Before the World Wide Web, do you remember how you would have found where Crimea is? How did you share pictures of your vacation or work when you were on the road? The Web has changed the way we work, share our lives with family and friends and even play games. This one innovation has brought an astonishing level of change in a short amount of time. Today, the Web is marking its 25th anniversary. On March 12, 1989, Tim Berners-Lee, a British computer scientist, introduced the idea of the World Wide Web in a proposal for an information system. Here, technology leaders, including Vint Cerf, and executives from Intel and AOL, reflect on how the Web has affected the world we live in.
On the Web’s 25th anniversary, Berners-Lee called on people from around the world to help define the Web's future. “We have much to do for the Web to reach its full potential,” he said in a statement and video interview released today. “We must continue to defend its core principles and tackle some key challenges.” Three of those challenges, he noted, are connecting the two-thirds of the planet not yet able to access the Web, deciding who has the right to collect and use our data, and creating a high-performance, open architecture that will run on any device. “Together, we have built an amazing Web but we still have a lot to do to make sure it’s for everyone,” said Berners-Lee.
Vint Cerf, known as one of the fathers of the Internet, has said that the Web and our digital devices have become integral parts of our lives, changing the way we discover things, who we communicate with and even how we think about communications. The American computer scientist, who has worked at IBM, DARPA and now Google as its vice president and chief Internet evangelist, said that the best of the Web is still ahead of us. "The future of the web is limited only by our imagination,” Cerf wrote in an email to Computerworld. “Ninety-nine percent of what we will do on the Web has yet to be invented."
“If you’re in the middle of the forest and you wonder the origin of this weird word or who started WWI, you can just look it up,” said Intel fellow Radia Perlman. “That’s kind of astonishing.” Perlman, who holds more than 100 patents, is largely known as the software designer and network engineer who invented spanning-tree protocol, the heart of Ethernet. “I’m constantly marveling at things that can’t possibly work but do,” she said. “Internet search is one of them. If 15 years ago someone said to me, 'I have an idea for a company that will crawl through the Internet and help people search for things and I’ll make it free,' I would have said, 'What a stupid idea.'”
Howard Schmidt sees the positives about the growth of the Web, as well as the dark side of it. Today, Schmidt is the CEO of R&H Security Consulting, but he spent 31 years working in the White House. A former White House security adviser, he became special adviser for cyberspace security just three months after the terrorist attacks of Sept. 11, 2001. “How do you measure the importance of something that replaced 3x5 cards?” he asked, adding that greater changes are ahead, especially with search. “In the future, it will be less about having a computer and the structure we’re used to. You won’t have to search for something. It’ll be your data and if you want something, there it is.”
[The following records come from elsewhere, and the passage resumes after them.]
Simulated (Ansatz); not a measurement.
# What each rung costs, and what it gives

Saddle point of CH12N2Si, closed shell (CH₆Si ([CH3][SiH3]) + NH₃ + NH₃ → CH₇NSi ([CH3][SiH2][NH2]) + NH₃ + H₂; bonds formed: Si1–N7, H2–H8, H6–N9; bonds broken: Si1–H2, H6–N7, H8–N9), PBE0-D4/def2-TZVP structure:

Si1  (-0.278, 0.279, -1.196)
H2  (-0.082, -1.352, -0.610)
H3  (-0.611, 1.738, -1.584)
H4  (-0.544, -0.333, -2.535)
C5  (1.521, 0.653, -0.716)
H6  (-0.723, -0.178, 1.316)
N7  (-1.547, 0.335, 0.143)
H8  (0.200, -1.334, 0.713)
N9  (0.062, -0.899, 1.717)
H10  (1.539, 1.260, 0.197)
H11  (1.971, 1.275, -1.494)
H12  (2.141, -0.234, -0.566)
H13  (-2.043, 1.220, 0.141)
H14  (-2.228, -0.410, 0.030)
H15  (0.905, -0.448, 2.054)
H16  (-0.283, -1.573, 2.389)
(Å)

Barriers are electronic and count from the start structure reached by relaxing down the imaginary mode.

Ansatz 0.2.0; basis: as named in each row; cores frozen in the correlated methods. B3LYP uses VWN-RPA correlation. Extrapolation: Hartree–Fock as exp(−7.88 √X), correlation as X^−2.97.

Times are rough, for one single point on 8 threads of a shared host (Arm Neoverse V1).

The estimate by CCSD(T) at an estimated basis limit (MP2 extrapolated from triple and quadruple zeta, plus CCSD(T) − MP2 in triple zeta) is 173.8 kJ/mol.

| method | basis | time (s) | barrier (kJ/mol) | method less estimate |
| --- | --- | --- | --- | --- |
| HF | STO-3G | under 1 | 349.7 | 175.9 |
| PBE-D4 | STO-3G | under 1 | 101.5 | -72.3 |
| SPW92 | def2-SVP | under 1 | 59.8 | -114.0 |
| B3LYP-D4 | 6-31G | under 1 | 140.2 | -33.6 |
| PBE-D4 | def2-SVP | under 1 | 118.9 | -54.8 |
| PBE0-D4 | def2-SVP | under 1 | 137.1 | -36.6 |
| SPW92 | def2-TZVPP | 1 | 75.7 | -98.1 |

Jeff Jaffe is chief executive officer of the World Wide Web Consortium, the Web’s main international standards organization. The MIT-trained computer scientist, who works with W3C director and Web inventor Berners-Lee, said the Web has far exceeded anything he could have imagined. “There are very few innovations that changed everything about people’s behavior,” Jaffe said. “But I also think it’s just a start.” In a future that will continue to struggle with the benefits of a Web that knows about you and the concerns about the Web that might know too much about you, Jaffe also said the Web will continue to alter industries like publishing. The publishing industry will be the Web and books will be interactive with links to online dictionaries and references.
When many people first began using the Web, they were using AOL.com. The online pioneer was there when we were all just sticking our toes in the waters of the Web. Curtis Brown, AOL's chief technology officer, said the Web was a critical advance that gave life to the company. "In the early days, AOL helped people get online, which was a challenge given the technology's infancy,” he said. “Bandwidth constraints, too, didn't allow for rich experiences with content or applications. Fast forward to today where… navigating and leveraging the power of the Web is what's valuable for people and for advertisers. The Web's evolution has allowed AOL to build platforms that have transformed us into a successful digital media company.”
The Web has played a critical role in climate change research, according to Dona Crawford, associate director for the Computation Directorate at Lawrence Livermore National Lab. “Of course it’s always better to collaborate,” she said. “We were all on airplanes all the time trying to work together. Then usher in the Web. Now you can get the top experts in chemistry and physics to all be on one team.” Lawrence Livermore has a program that brings together all the climate models from around the world and makes them available globally. “It’s all the microclimates from around the world,” Crawford said. “How else will we understand what’s going on with the climate if we can’t look at it from a global scale? We couldn’t do that without the Web.”